We maintain our BUY call on Serba Dinamik Holdings (Serba) with an unchanged fair value of RM2.20/share, based on a 30% discount to our diluted sum-of-parts valuation of RM3.15/share.
We are neutral on Serba exiting its 25% associate CSE Global (CSE) as the group expects to utilize the cash disposal proceeds of S$58mil (RM177mil) for working capital which will generate higher earnings accretion.
Recall that Serba had invested the same Singapore dollar amount over 2 years ago on 13 April 2018 but at a lower RM171mil due to the depreciation of the ringgit since then.
Hence, the sale’s forex gain of RM6mil together with dividends paid out will partly offset the reversal of associate contributions recognised since the stake acquisition. As such, we understand that the one-off loss from the sale which Serba will recognise will be relatively marginal.

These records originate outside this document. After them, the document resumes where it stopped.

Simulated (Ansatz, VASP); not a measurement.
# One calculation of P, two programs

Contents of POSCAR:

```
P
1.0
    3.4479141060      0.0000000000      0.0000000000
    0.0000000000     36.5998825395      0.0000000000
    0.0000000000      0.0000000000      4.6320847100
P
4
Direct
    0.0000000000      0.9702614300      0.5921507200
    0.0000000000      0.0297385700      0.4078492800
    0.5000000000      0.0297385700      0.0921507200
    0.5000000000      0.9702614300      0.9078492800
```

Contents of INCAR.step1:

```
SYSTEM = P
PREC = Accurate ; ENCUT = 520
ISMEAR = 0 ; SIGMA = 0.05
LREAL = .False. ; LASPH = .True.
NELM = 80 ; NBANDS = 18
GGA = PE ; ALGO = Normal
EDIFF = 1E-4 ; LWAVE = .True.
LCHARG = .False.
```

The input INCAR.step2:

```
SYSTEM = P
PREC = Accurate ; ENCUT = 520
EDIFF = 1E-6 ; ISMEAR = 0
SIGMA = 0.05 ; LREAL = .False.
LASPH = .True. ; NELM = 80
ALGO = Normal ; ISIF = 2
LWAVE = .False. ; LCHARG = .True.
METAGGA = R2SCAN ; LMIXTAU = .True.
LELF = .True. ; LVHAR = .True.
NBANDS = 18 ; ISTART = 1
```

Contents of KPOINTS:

The selling price of S$0.45/share translates to a prevailing PE of 10x based on CSE’s FY19 net profit of RM24mil. Assuming an interest saving rate of 5%, we estimate that the loss of the associate contribution will lead to a slight FY21F net profit decline of 1%. However, the cash proceeds will also slightly reduce the group’s FY20F net gearing from 63% to 57%. Hence, our forecasts are maintained.
SGX-listed CSE Global Group provides integrated industrial automation, telecommunications and environmental solutions projects in the Americas, Asia Pacific, Europe, Middle East and Africa. CSE operates a network of 41 offices in 17 countries with over 90% of its revenue derived outside Singapore.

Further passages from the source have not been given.